- Judges can approve computer search warrants without a location
- Senator vows to overturn rule he says undermines privacy
The U.S. Supreme Court adopted a rule making it easier for the FBI to access computers remotely when their locations are unknown, a move privacy advocates say gives the bureau the power to hack into thousands of computers.
The change issued by the top court Thursday lets judges issue search warrants for computers that may not be located within their jurisdictions. U.S. officials have portrayed the change as a common-sense administrative revision that’s needed because criminals increasingly use technology to hide their true locations.
“The use of remote searches is often the only mechanism available to law enforcement to identify and apprehend" criminals, Justice Department spokesman Peter Carr said in an e-mail. Remote access refers to accessing computers over the Internet.
The government wouldn’t be authorized “to undertake any search or seizure, or use any remote search technique, not already permitted under current law" or have additional powers to conduct searches outside the U.S., Carr said.
The change, which amended Rule 41 of the Federal Rules of Criminal Procedure, was submitted to Congress by the Supreme Court. The amendment will go into effect on Dec. 1 unless Congress acts to stop it.

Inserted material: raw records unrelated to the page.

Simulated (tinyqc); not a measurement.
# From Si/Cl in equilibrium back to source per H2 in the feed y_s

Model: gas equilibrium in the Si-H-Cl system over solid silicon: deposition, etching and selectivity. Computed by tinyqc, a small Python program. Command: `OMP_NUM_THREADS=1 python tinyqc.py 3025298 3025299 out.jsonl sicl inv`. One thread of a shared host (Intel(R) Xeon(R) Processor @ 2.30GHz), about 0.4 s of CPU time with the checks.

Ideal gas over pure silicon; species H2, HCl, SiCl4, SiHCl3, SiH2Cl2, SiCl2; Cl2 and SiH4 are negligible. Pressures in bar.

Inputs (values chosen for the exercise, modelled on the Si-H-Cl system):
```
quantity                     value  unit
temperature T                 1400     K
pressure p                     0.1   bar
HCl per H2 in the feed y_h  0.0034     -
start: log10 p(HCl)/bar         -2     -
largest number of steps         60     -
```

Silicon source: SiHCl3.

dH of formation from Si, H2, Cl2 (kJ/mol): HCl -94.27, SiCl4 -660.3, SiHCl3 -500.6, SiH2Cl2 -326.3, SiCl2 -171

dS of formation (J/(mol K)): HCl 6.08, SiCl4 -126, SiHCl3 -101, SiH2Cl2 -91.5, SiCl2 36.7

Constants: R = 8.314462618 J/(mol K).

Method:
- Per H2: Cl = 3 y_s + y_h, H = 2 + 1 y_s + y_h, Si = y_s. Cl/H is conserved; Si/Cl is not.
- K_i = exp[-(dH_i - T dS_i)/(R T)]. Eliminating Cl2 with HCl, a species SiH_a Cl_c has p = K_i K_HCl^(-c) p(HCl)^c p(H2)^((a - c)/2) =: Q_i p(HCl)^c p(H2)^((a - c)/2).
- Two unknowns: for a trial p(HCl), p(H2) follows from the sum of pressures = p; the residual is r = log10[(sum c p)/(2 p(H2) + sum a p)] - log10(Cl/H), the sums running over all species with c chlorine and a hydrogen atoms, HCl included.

Senator Ron Wyden, an Oregon Democrat, has vowed to introduce legislation to reverse the new computer search rule.
It “will have significant consequences for Americans’ privacy and the scope of the government’s powers to conduct remote surveillance and searches of electronic devices," Wyden said in a statement.
“The government would now be able to obtain a single warrant to access and search thousands or millions of computers at once; and the vast majority of the affected computers would belong to the victims, not the perpetrators, of a cybercrime," Wyden said.